ENGL 203: Medieval Literature
Dr. Debora B. Schwartz
English Department, California Polytechnic State University
Chaucer, The Canterbury Tales I:
the General Prologue
[page numbers in NA refer to 9th ed., 2012; click HERE to access study guide with pagination from the NA 8th ed., 2006 ]
Make sure you have read the general background information NA 13-17 (on the Fourteenth Century), 25 (final paragraph on Chaucerian verse), 238-43 (headnotes to Chaucer, the Canterbury Tales and the General Prologue), 340 (on the close of the Canterbury Tales) and 370-73 (headnote to William Langland, Piers Plowman). Know the significance of the following titles/names/terms: dream vision, Guillaume de Lorris, Jean de Meun, the Romance of the Rose, Boethius (esp. his Consolation of Philosophy), Boccaccio (esp. his Decameron), Saint Thomas à Becket, Canterbury Cathedral. Know dates for Chaucer's birth and death (NA 238) and for the composition of the Canterbury Tales collection as a whole (NA 241-42). What was Chaucer's social class? Was his life experience limited by his birth? How did he come by his familiarity with other aspects of 14th-century English society? What factors contributed to his formal and informal education? What languages did he read and how was he likely to have learned them (NA 240)? Know meaning of the term "frame narrative" and what Italian work (author and title) was a model of this genre (if not a source) for Chaucer (see NA 241). Know what is meant by the "fragments" of the Canterbury Tales (NA 242). How many Canterbury Tales were originally planned? How many of the projected tales were actually written? What sort of verse is used for most of the Canterbury Tales (including all of our readings except for Chaucer's Retraction)? What was its metrical form? (know the correct term and be able to define it -- number of syllables and stress pattern -- see NA 25). Know what is meant by Chaucer's "Retraction" (see the headnote entitled "Close of the Canterbury Tales, NA 340, and text, NA 342-3).

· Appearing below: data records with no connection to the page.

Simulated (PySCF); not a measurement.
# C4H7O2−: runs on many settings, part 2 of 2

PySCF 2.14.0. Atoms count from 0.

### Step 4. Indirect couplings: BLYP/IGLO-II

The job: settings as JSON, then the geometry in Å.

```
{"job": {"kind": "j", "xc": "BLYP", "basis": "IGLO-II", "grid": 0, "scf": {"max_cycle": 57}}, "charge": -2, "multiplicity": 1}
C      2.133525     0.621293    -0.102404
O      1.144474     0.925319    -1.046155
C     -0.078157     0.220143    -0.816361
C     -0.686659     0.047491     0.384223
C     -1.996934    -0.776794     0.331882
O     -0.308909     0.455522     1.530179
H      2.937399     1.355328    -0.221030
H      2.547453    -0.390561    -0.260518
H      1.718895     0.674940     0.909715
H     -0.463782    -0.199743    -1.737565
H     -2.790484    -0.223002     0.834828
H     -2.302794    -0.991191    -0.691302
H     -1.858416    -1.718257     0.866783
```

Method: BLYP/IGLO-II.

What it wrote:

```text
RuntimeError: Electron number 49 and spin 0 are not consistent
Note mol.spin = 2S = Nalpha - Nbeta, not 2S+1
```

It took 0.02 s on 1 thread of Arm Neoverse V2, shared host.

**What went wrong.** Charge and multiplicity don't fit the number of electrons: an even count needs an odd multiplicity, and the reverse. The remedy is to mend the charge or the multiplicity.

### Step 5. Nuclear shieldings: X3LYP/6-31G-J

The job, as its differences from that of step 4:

You are responsible for the WHOLE TEXT in your modern English translation, but also for the following lines in the original Middle English printed in Norton: lines 1-42 (the opening) and the portraits of the Knight, Squire, Prioress, Monk, Friar, Clerk, Parson, Plowman, and Pardoner, lines 43-100, 118-271, 287-310, 447-478, 479-543, 671-716. For help on the language, consult one of the linked websites and/or NA 15-19. Be sure to bring BOTH the Norton Anthology (or photocopy of NA pp. 243-63 and 340-343) AND your translation to class!
We will discuss lines 1-42 as "opening signals" for the Canterbury Tales as a whole; we will then consider the whole General Prologue as an example of "Estates Satire." In order for these discussions to make sense to you, some background information is necessary.
In feudal times, medieval society was viewed as being made up of three categories of peoples, or "estates" (from the Latin word "status"): the Clergy (those that prayed = the First Estate), the Nobility (those that fought = the Second Estate), and the peasantry (those who produced the food which supported those who fought and prayed = the Third Estate). The second and third estates (Aristocracy and peasantry) are a matter of birth, while the first (the Church) is entered into, willingly or not, by individuals of varying social origin. While the medieval estates are not the exact equivalent of modern social classes, high status within the Church was frequently a matter of birth: no matter how saintly or pious, a peasant (like Caedmon) was unlikely to end up an abbot, a bishop, or a high ranking Church official (like the Venerable Bede). In addition to these broad categories, there were also three specifically feminine estates: virgins, wives and widows. Note that the general (i.e. male) estates are defined by how one makes a living (still thought by many today to be more important for men than for women), while the "female" estates are defined by sexual activity, that is, according to the men with whom the woman does, no longer does, or never did, sleep. The Wife of Bath will represent two out of three of these "feminine estates" (and she will have a lot to say about the Church's emphasis on the third!)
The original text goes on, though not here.